Most landscape photographers will agree that post-production is essential to the art, but while the debate of how far you should go is left to individual preferences, the question is how far you can go while maintaining the image’s believability.
A raw image straight out of the camera isn’t necessarily believable because of the flat appearance, yet a stunning sunrise that remains true to the setting may appear fake to your audience. So what is the key to crafting an edit that maintains believability? One technique is to identify strong sources of neutral tones — like clouds, water, fog, and snow — in the landscape to anchor the rest of the image.
During post-production purgatory, these neutral tones will serve as a visual root: if you over-saturate the image or push the white balance too far, the neutral tones will fall apart. On the other hand, by leaving neutral tones untouched, you can enjoy almost unlimited creative liberty.

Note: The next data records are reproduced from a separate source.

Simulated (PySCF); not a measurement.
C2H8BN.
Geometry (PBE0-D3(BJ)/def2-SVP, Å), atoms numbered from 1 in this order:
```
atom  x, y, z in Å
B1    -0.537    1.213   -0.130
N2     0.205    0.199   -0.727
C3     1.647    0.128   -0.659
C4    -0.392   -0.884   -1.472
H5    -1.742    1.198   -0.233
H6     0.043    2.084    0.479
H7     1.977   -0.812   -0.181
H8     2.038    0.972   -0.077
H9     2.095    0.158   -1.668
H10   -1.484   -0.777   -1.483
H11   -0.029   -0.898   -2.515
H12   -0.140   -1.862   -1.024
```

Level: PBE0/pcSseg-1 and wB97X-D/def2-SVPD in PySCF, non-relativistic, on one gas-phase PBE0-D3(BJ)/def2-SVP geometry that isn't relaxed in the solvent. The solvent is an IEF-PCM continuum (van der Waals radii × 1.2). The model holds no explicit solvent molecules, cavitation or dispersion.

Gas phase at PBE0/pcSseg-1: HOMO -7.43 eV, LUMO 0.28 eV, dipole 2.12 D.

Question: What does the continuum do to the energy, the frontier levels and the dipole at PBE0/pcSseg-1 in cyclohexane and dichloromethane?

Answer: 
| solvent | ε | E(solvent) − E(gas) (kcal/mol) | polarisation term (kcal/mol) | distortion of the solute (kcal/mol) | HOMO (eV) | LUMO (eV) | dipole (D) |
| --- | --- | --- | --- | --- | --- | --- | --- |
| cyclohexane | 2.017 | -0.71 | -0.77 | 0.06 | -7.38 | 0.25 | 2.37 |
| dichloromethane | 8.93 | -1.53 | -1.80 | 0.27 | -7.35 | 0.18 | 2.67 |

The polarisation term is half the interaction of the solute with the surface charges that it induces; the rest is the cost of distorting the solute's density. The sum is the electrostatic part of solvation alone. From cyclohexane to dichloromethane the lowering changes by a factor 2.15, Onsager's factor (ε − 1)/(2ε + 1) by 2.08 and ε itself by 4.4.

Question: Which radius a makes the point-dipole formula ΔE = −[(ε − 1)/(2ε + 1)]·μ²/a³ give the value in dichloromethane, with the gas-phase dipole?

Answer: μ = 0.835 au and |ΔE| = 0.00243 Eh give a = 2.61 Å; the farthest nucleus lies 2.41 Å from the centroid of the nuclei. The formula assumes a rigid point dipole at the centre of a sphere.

That might sound dishonest, but this liberty is most powerful when you are trying to produce an edit that is faithful to the setting. After all, camera sensors are not the final word on integrity: dawn and dusk shoots tend to produce dramatic colors and lighting that can take days of post-production to accurately reproduce.
On your next shoot, keep an eye open for a good neutral source to include as a subject in your composition. As you shoot more fantastic landscapes, the neutral tones will provide a visual anchor that helps true-to-life colors burst with realism.